Director - Tony Bancroft, Barry Cook
Cast - Ming Na-Wen, Eddie Murphy
Country of Origin - U.S.
Discs - 3
Distributor - Disney
Reviewer - Scott MacDonald
Date - 03/18/13
The Film (4/5)
With certain animation studios like Disney, Pixar, Aardman, Ghibli, Gainax, etc I tend to view them as a creative entity. The reason I bring this up, is that even though not one single person is responsible for the creative output for Disney Animation (or in turn Pixar, Ghibli, etc) I tend to watch the the ups and downs of the studio, and weigh them as I would as a single entity. Disney Animation historically speaking has some of the greatest feature films in American animation history, but like any creator it has lost its way numerous times only to find itself on top once again.

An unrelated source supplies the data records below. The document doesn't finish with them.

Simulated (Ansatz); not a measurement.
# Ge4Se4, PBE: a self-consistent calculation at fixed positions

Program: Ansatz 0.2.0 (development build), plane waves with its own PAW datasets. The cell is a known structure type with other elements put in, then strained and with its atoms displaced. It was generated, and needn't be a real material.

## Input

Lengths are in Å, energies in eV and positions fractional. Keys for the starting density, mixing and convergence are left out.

Disney throughout the 50's and 60's created quite a bit of classic animation, but in the 70's they had hit what is perceived as a slump, this was rectified in the 80's with a new Golden Period that lasted from The Little Mermaid to the Lion King. However, after that Disney was once again in a position of perceived mediocrity as far as many mainstream viewers were concerned. The thing about these downtimes in studio history is that they do tend to produce very good films during these periods. In the 70's and 80's they produced fine films like The Sword and the Stone, Robin Hood, and the Black Cauldron, but to name a few. During the late 90's and early 2000's they released quite a few minor goodies like the Emperors New Groove, and 2 films that were released on Blu-ray in double feature form this week the Hunchback of Notre Dame and Mulan.
Disney's Princess line has always been a heavy hitter for them both in the box office, and for merchandising. In the early 90's they managed to add to the pre-existing stable of Disney Princesses Jasmine (from Aladdin), Belle (Beauty and the Beast) and Ariel (The Little Mermaid). Mulan feels like an attempt to add another Princess to that canon, but in a cross-marketing ploy also reach out to the action market typically populated by young boys by sending this princess out to war.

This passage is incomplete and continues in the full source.